A review by danielle_w
Lincoln in the Bardo by George Saunders

5.0

This book, in style and content, is truly unlike any I've read. It's like the cosmos- hundreds of unrelated pinpoints pulled together by a force of nature. In this instance, the force of nature is the death of 9 year old Willie Lincoln.
The people dictating most of the story are ghosts who can't come to terms with the fact that they are dead, so they live 'in the bardo'- a waiting place- convinced that they are only sick and waiting to become alive again.
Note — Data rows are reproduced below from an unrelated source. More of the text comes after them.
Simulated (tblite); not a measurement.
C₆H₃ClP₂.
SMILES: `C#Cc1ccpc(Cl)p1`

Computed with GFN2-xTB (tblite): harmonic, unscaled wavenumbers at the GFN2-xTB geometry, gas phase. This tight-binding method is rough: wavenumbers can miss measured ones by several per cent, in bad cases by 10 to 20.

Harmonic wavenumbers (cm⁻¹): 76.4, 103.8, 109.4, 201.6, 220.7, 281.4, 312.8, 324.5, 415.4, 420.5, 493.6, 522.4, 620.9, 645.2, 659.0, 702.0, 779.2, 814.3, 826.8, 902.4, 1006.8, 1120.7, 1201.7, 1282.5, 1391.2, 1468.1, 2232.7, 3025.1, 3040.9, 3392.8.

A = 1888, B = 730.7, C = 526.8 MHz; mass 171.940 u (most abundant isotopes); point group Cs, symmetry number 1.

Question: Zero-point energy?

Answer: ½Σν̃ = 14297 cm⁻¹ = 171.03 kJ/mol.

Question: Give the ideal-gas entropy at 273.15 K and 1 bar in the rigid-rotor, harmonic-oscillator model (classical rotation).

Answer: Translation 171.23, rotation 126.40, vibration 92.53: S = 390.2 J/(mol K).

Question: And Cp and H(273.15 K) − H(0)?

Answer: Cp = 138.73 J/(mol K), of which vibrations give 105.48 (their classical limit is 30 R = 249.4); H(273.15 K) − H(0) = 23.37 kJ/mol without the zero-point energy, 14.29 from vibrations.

Points of view shift from ghosts who are living in 'the bardo', to excerpts from real newspapers during the Lincoln presidency, to fictionalized Willie himself, to excerpts from actual diary entries written by the graveyard caretaker, to the thoughts of Abraham Lincoln when the ghosts float into his body. Because of all this, it almost reads as a play. The shifting POVs give you glimpses of hundreds of characters who range from evil, crass men to righteous ones. (Be warned, the crass stories are in no way sanitized).
Saunders somehow blurs the line between fiction and nonfiction, yet this book could not accurately be called historic fiction. It's nonfiction in a slightly altered universe.
I appreciate the tone shifts throughout this book- which is refreshing. You'd expect a book about death (and therefore the life before it) to be self-aware, introspective and profound. There are certainly moments of this, particularly as the living Lincoln comes to terms with his young son's death in the graveyard, holding his dead body. Instead, it's like Saunders is casually dictating the stories of each voice who speaks (seriously, you forget this is fiction). You feel as though you are looking through both sides of a thin curtain in this graveyard.
Saunders is a bit boyish throughout the book- puerile gags that had me rolling my eyes at times. Then again, he is a satirist, so that could be expected.
Subplots (or rather, plots of sub characters) include uncensored depictions of rape and homosexuality and strong language.